Question

In: Economics

The market for produce is close to perfect competition. To most consumers one tomato is indistinguishable...

The market for produce is close to perfect competition. To most consumers one tomato is indistinguishable from another and who produced the tomato isn't a factor in decisions about whether to buy one or not. There are few barriers to entry, as anyone can plant tomatoes and try to sell them. There are no proprietary trade secrets for growing tomatoes. How does the free entry and exit of competitors affect prices in markets such as this?

a. Prices are unaffected by the entry and exit of producers, since prices are a function of the supply and demand curves, not the number of producers.

b. When producers are making an economic profit, competitors will produce more to make the same profit, but they will charge the same prices.

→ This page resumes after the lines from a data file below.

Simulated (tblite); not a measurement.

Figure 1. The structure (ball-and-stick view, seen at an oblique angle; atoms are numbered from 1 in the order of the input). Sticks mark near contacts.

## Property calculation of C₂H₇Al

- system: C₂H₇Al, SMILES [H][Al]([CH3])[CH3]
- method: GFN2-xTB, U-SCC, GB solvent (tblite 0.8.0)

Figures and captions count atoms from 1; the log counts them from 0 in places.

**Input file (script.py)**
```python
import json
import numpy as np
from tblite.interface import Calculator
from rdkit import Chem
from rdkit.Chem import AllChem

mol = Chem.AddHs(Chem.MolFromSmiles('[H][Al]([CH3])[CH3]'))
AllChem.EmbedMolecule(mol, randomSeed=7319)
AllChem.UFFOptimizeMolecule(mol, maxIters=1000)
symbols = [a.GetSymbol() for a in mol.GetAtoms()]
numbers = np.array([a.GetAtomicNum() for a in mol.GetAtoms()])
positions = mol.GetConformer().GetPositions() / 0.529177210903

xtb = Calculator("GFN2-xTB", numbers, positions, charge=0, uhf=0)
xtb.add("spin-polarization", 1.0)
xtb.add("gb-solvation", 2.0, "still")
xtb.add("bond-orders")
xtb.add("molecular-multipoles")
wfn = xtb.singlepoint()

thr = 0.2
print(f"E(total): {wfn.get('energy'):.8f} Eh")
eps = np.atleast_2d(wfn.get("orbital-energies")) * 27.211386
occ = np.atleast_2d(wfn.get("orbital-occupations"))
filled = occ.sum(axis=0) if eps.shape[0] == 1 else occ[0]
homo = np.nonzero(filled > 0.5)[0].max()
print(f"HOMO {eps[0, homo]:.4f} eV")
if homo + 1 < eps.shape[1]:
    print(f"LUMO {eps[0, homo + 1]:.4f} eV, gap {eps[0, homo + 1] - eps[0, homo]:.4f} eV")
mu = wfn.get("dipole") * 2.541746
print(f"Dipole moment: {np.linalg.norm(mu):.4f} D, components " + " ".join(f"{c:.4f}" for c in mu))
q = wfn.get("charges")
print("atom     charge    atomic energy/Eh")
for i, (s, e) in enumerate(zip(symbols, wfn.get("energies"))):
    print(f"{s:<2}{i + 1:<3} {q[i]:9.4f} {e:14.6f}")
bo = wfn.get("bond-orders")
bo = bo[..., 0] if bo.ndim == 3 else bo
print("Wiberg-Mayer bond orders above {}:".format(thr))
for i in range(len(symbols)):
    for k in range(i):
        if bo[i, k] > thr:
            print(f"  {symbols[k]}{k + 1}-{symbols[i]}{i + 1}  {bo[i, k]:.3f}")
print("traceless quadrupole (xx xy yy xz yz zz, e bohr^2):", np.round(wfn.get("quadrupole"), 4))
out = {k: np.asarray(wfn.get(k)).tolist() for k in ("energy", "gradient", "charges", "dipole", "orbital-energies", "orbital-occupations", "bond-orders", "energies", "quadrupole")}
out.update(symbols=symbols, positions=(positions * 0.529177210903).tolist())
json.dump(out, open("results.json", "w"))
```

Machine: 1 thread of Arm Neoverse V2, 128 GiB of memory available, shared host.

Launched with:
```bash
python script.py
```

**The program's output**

c. As producers start to make an economic profit, they will hold down prices in order to discourage competitors from entering the market and stabilizing prices at the equilibrium price.

d.

If producers are making an economic profit, competitors can easily enter the market, increasing supply and lowering prices.

Solutions

Expert Solution

Since the market is close to perfect competition and there are few barriers to entry, a new firm is free to enter the industry and an existing firm to leave it. Because of free entry and exit, firms in the long run make normal profits because in case there are extra normal profits, new firms will join the industry causing the market supply to increase and market price to fall because of which extra normal profits will be wiped out. In case of extra normal losses, some of the existing firm will leave the industry causing the market supply to decrease and market price to increase because of which extra normal losses will be wiped out. Because of free entry, new producers producing the same product join the market which increases the supply in the market. As the supply now exceeds the demand, the market price will fall as the producers will be selling any amount of the commodity at a lower price.

So, the answer is that if producers are making an economic profit, competitors can easily enter the market, increasing supply and lowering prices.